Which would mean it shouldn't light up.
See my varicap diodes page
http://www.hanssummers.com/varicap .
On the other hand: there's a good
argument which I refer to daily,
which says: if it ain't broke don't fix
it. Diodes do seem to exhibit
a variable capacitance even when forward
biased, though this probably
has other undesirable side effects such
as lowering the Q.But that
won't matter much in this non-critical
application anyway.

73 de Hans G0UPL


On Thu, Apr 22, 2010 at 7:06 PM, Bill
Meara
wrote:

I just finished my version of Hans
Summers' ultra
simple QRSS beacon (I mean, uh, MEPT). I've been
discussing it on http://soldersmoke.blogspot.com

I got some instant gratification. My QRO
20mw rig was still making it
into Johan's grabber at around 1840
tonight. So I figured the new 10 mW
rig would also be visible. Sure enough --
there it was, rocking along at
10140030. Square wave FSK from an
astable multivibrator.
I confirmed it was me by turning it off at 1850. Right
on cue, it disappeared from the
ON5EX screen. Very cool.
I'll leave it on for awhile tonight,
but the band seems to be shutting
down. Please keep an eye out for it
tomorrow.

73 Bill I0/N2CQR

Sunday, April 25, 2010

Running into Alan, VK2ZAY, in Belgium

I first met Alan, VK2ZAY, years ago when his web site alerted Billy and me to the fascinating world of trivial electric motors. Over the years we seem to have bounced around in similar kinds of projects. Yesterday morning, our two QRSS signals sort of crashed into each other in Belgium, on the "grabber" of Johan, ON5EX. Alan was making the LONG trip on about 1.5 watts, with all kinds of cool and sophisticated modulation (including HELL). My sig was, in comparison, a local, and a crude local at that: just 10 mW with nothing but an FSK pattern. For few minutes there we were on exactly the same freq, so I shifted up by about 20 hertz (amazing how quickly we get used to making such TINY frequency changes!). The screen shot above shows the results.

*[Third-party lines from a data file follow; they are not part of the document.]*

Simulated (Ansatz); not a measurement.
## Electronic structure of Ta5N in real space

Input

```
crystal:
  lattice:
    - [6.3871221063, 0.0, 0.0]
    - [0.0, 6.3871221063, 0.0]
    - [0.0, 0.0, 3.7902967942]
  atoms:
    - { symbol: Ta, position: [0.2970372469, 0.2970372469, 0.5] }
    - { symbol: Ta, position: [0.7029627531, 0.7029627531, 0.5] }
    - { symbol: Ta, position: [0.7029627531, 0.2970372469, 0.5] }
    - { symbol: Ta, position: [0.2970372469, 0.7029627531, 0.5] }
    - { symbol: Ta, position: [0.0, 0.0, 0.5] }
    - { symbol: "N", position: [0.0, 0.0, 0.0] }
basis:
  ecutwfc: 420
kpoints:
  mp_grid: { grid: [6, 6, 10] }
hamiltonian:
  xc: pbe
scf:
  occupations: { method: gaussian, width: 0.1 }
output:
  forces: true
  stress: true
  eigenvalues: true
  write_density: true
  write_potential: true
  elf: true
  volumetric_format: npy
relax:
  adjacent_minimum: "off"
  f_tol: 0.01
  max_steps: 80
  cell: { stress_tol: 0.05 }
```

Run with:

Here is a shot of one version of Alan's constantly evolving QRSS rig.

Conditions aren't quite so good this morning. Alan's signal is visible on the ON5EX grabber, but mine is only very faintly and intermittently in there.

I included the photo from Alan's Twitter page, because I felt a bit guilty about the last picture we ran of him -- he was wearing a hat made of LED's!

Saturday, April 24, 2010

HOMEBREW HERO: George Dobbs, G3RJV

This morning the mailing lists alerted me to a video of a recent talk by George Dobbs, G3RJV, of the G-QRP club. As I sat here in Rome and tinkered with my QRPp QRSS beacon, I went to the site, plugged in my earphones and was presented with a really wonderful, inspirational program. George has a truly unique way of combining the technical and the spiritual. (A while back he declared that my London shack had an element of "Wabi-Sabi" too it -- my wife heard this, did some research on Wabi Sabi, and found it very helpful in her garden design work.) In this talk, George reviews QRP construction techniques -- I learned about additional uses for garden slug tape, and heard for the first time of the new "Limmerick" PC board technique. George talks about the history and the evolution of some of the most well known QRP rigs (I builtone of those Sudden receivers!). And he talks about books for the QRPer (like me, he has a special fondness for SSDRA). Most important, I think, are George's comments about the spiritual, philosphical aspects of what we do, about why this hobby makes us happy.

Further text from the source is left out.